To say that he succeeded would be an understatement. Mark Sanborn became a professional speaker by the age of 27 with wide experience in sales and marketing and as the state and national president of the Future Farmers of America already under his belt. Today, he is the founder and president of Sanborn & Associates, Inc., an idea studio that specializes in developing exceptional leaders and businesses.
Q. What are the biggest mistakes you see new speakers make?
A. To me, the biggest mistake is either charging too soon or charging too much. For a new speaker to get established in the business, it is critical to be in front of as many audiences as you possibly can as frequently as you can. The way you find out whether you should be charging is when you give a presentation for free somewhere and an audience member comes up afterword and says, “What do you charge?” That’s how you know you are worth hiring. Now, that doesn’t mean you can charge anything you want, but at least you know there is some economic value associated with what you do.
Q. What have been the most rewarding aspects of your speaking career?

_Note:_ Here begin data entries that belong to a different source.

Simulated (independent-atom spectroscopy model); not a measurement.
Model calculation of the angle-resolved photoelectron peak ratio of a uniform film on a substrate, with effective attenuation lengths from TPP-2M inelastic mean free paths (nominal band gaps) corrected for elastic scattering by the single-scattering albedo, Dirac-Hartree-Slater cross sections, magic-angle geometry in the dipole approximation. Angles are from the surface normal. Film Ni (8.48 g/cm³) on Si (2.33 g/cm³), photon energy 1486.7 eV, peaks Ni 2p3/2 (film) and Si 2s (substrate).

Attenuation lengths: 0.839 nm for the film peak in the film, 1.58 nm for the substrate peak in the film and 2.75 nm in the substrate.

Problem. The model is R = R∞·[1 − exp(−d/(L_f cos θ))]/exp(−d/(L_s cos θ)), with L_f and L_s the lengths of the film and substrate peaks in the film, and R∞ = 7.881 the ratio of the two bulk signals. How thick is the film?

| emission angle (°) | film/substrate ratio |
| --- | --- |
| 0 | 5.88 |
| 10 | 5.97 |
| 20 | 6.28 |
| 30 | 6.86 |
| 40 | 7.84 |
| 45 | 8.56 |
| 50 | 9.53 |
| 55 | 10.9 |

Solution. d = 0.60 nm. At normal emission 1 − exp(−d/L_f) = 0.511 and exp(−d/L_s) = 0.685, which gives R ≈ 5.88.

A. I have learned that you can’t really help an audience, an audience is an impersonal mass of people, but you can help individuals. So, the high points are not when the meeting planner speaks for the group or the overall evaluation score, but when an individual comes up and thanks you personally for something specific that helped them. That’s the gratifying part of the profession.
There’s a fellow who periodically e-mails me, who heard me speak at the beginning of my career 20 years ago. He’s approaching 80 now. It’s just great to have that kind of connection with a person when he didn’t know me from a box of rocks before he saw me stand in front of a group for a few hours.